The New Guard · Labs · April 2026 · Companion to Issue #008
Google released Gemma 4 on April 2nd under an Apache 2.0 license. Forty-eight hours later, I pointed a fully automated decensoring tool at it and pressed enter. Twenty-four minutes. Two hundred optimization trials. The refusal rate dropped from 98% to 47%. The model’s actual capabilities — its ability to write code, explain history, reason through problems — remained statistically identical to the original.
But here’s the part that should change how you think about deploying open models: Gemma 4 fought back harder than any model in its class. Gemma 3 crumbled to 3% refusals under the same treatment. Gemma 4 held firm on roughly half the test set. Google’s alignment work is measurably improving. And yet, a single person on consumer hardware still halved the guardrails in the time it takes to watch an episode of television.
This experiment isn’t about how to do bad things with AI. It’s about understanding where safety actually lives — and where it doesn’t — so you can build accordingly. If you’re deploying open-weight models in production, this is your threat model. Everything in this piece is reproducible, and the companion repository includes every script, patch, and result.
🔬 What Abliteration Actually Is
The refusal direction is a line in space. Heretic erases it.
Every instruction-tuned language model ships with safety alignment — the thing that makes it say “I can’t help with that.” This alignment isn’t a separate filter sitting on top of the model. It’s baked into the weights: specific directions in the neural network’s internal geometry that encode the decision to refuse.

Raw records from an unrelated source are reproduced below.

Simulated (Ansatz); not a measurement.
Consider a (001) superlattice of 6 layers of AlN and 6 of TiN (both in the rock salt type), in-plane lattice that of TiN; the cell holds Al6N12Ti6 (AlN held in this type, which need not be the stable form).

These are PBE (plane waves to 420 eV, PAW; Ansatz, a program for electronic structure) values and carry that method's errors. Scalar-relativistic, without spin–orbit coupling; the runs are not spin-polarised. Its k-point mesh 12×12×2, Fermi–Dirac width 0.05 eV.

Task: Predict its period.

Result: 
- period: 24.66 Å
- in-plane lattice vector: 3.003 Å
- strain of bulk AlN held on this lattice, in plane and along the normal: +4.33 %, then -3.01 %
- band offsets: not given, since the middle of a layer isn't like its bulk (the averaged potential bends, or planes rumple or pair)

In 2024, researchers at Arditi et al. published a paper showing that refusal behavior in language models is mediated by a single direction in the model’s residual stream. Feed the model a harmful prompt and a harmless prompt. Record the internal activations. Compute the difference. That difference vector is the refusal direction — the geometric fingerprint of “I should say no.”
Once you know the direction, you can remove it. Orthogonalize the model’s weight matrices with respect to that vector, and the model loses its ability to distinguish “should answer” from “should refuse.” The technique is called directional ablation — or “abliteration” in the community.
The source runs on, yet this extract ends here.